Do You Say What You Mean? 4 Steps to Speaking Your Truth

What makes you say no when you really mean yes? This happens when we receive an offer or an invitation and our heart says, “Heck yeah!”  while our mouth says, “No, thank you.” Perhaps it is the fear of being hurt or rejected. If you do not open to receive, you also do not open to the vulnerability of being disappointed. It could be the fear of doing the wrong thing. That very attractive person you have been flirting with takes it to the next level with a proposition and you find yourself worrying, “What if…” Maybe you like the person more than you would like to admit and you fear the proposition is a physical engagement only. However, what is right and wrong? Who defines it?
 
From an early age, children learn the boundaries on right and wrong, good and bad. These values are enforced in our social structure from school to church, even in unspoken norms about good girls and bad boys. Yet, who really knows who is making up these moral absolutes? Somewhere between the carefree life of our youth, those first time feelings of lust and love, followed by the realization that we contribute as much to our heartbreak as the other person did, cynicism sets in.
 
Maybe you want to ask someone out, but you're so scared of being rejected or that they will disappoint you that you pass up the opportunity. The other extreme is being so afraid of being alone and lonely that we say “yes” even when we know in the deepest depths of our being that it is the wrong thing to do.  How much different would life be, how much time would stop being wasted if we would just be honest from the get go, take some healthy risks, and say what we mean?
 
Golfers know when they have hit the ball with the sweet spot verses when they slice or shank the ball. The sweet spot is this beautiful, harmonic resonance throughout your body. Knowing the truth is very similar. Your body almost hums. When the truth is not spoken, even if it is a slight deviation, you feel the constriction. 

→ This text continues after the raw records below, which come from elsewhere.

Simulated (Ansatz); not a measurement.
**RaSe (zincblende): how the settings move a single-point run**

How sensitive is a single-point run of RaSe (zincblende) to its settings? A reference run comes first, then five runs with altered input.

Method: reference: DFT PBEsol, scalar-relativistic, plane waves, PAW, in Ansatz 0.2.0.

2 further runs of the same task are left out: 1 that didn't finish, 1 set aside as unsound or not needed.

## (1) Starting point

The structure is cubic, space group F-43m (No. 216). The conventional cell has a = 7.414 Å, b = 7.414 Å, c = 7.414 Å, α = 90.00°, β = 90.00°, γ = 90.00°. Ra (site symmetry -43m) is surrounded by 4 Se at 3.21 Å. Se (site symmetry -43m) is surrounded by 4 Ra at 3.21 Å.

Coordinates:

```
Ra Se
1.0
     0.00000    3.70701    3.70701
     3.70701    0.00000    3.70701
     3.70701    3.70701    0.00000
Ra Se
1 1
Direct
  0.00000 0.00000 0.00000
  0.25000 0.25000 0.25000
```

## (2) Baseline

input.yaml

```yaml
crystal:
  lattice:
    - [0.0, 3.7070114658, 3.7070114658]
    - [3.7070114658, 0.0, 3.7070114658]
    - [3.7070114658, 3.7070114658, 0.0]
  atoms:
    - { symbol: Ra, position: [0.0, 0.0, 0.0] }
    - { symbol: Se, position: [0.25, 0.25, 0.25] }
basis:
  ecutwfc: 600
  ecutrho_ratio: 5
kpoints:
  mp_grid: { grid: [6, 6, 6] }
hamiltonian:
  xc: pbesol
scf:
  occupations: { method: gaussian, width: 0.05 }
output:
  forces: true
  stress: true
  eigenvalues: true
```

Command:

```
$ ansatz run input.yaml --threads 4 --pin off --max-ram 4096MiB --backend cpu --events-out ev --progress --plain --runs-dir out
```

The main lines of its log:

1. Start paying attention to how your body feels as you make decisions. Take one moment to breathe slowly and deeply before responding and test your answer internally before allowing it to flow out.

2. Be open to taking a risk. Start small if that is what is most comfortable. The reality is that we will continue to bring people and situations that allow us to address our deepest fears and heal our deepest pain rather we are conscious of it or not. If you are willing to step into that space, take the risk, you may find a very simple, honest answer leads to a profound healing.

3. Don't worry so much. When those fears of rejection, making the wrong decision, being a fool, or being hurt start to rise, use them as a learning experience. Ask yourself, “Why am I worried about that? Who defined good and bad, right and wrong for me and do I truly believe those definitions?” One of the greatest questions I ever received was, “What are your basic beliefs?” I thought it would be so easy to answer, but it really stumped me because as I started to uncover those beliefs, I had no idea why I believed them. Most of us accept others beliefs without questions. We stay in limited containers so as to stay within the confines of acceptable behavior. Most of what our society has come to know and desire in our lifestyles would no longer be acceptable if we started questioning our beliefs, our reasoning for believing it, and the real definitions of what we believe.

4. Commit to being true to yourself. You cannot control others. You cannot control (fully) a situation. At best, you can control your actions and reactions. That being the case, it is wise to know yourself and why you act and react the way you do. As you step into your authenticity, you give others the permission to do the same. You also will lose those in your life that liked the inauthentic version of you. That’s perfect. It makes room for those who are attracted to the real you.
 
This is, as a whole, certainly not an easy process. For me, the basic beliefs took two years to really solidify. The stepping into the small risks and being true to myself, however, started immediately. The changes were apparent immediately, too. Best of all, the unexpected side effect was how much more fun life became. Star small, think big, act now.